Mr. Speaker, I am pleased to rise on the report stage motions in Group No. 1 on Bill C-24, a bill which has garnered an awful lot of attention, particularly because as a totality, it brings forward to the House the principle that there is a public perception that the business community has an undue influence on those in political life. I believe all members would agree with that sentiment.
To change the rules regarding donations, a number of questions have been raised. I am going to do what I can to explain some of the changes that have been made and are proposed in the bill. In Group No. 1, Motion No. 4 introduces an inflation factor regarding the amounts payable to political parties based on the number of votes that they get.
The inflation factor is understandable, however I must find out whether the last election is reflective of the participation of each of those parties in terms of corporate and union donations. It may be an aberration. I do not know whether or not there has been enough study done to ensure that the last election is within the range of a reasonable breakdown of the corporate and union support.
Motion No. 8 deals with the amount to be subsidized for a candidate's election expenses. It would increase from 50% to 60% as an adjustment to assist candidates in an election. Individual candidates in a riding would not be able to rely on corporate donations other than the limit allowed which, in a large number of cases, would be a substantial reduction in their ability to raise funds. It is certainly going to shift the onus to a greater participation by individuals. I am not sure whether there is more to the 50% to 60% as a transitional provision. It would appear that it is not a transitional provision, but, in fact, a permanent provision and I am not sure whether that was the intent of the original proposal when the bill was first brought to this place.

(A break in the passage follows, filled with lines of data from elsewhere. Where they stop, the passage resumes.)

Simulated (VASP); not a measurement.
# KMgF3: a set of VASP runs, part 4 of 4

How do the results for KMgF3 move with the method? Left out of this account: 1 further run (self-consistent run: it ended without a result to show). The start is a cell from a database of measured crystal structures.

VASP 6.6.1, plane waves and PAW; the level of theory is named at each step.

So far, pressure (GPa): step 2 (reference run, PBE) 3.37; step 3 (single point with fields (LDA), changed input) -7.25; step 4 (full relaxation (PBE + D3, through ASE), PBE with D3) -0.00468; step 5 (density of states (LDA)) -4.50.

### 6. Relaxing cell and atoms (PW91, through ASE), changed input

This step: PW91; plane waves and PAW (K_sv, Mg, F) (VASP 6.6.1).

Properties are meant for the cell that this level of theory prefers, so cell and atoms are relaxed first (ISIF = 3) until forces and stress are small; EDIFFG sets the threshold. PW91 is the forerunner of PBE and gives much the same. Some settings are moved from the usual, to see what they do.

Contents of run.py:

The last item deals with advancing a full year amount in the first year and has to do with cash flow issues. I think I can understand that and would be supportive with an implementation date of January 1, 2004. Having said that, the fundamental issue goes right back to the principle which is being presented and strongly recommended to the House by the Prime Minister.
We must address the issue concerning the integrity of people in public life. There should be no allusion that a simple change in fundraising issues could deal effectively with the full scope of the problem. It has taken a long time for people in public life to get this reputation. It is going to take a long time before the public at large feels more comfortable vis-à-vis the people or organizations who influence Parliament.
Having said that, I would question the principle that corporate donations should be restricted to $1,000 across the country. That $1,000 actually gives the corporate donor or a union the full maximum tax credit allowed under the Income Tax Act, namely $500 of benefit. It peaks out below $1,000 so that the direct cost to the taxpayer in terms of the tax expenditure or the reduction of taxes otherwise payable is unchanged by the bill.
The fact that we continue to have corporate donations to a certain extent means that the administrative and mechanics of the system of donations for political purposes continues to be fully in place. Although there is a cap now, there will probably be even more work to determine whether or not compliance with the act has been met by companies. I can see a tremendous amount of cost.
I would argue that the total elimination of all corporate and union donations would be a savings to taxpayers because we would not have the administrative costs. It would be a more streamlined process. Having run in four federal elections, I know how complex the returns are for members when they have to audit their election expenses as well as others who administer fundraising activities in off-election years.
I raise these in good faith because I fundamentally believe in the principle underlying the bill. By addressing this issue the integrity of parliamentarians, of people in public office, will be improved in terms of public perception. I will support the bill on that basis. We are now at a point where members are discussing certain changes. I hope, as a consequence of considering some of the mechanics,--and I can only believe that the committee has touched on some of the points that I raised--that I will be satisfied that these changes being proposed in Group No. 1 would improve the bill and enhance the public perception of the credibility of the bill and its intent.
In conclusion, I support the bill at this point on the main principle. I look forward to following the debate and to participate further with other groups to ensure that when we finish, and have our votes, that we have the best bill possible. Should there be other items that could be dealt with, I trust that all those who have that opportunity to further improve the bill will in fact take that opportunity.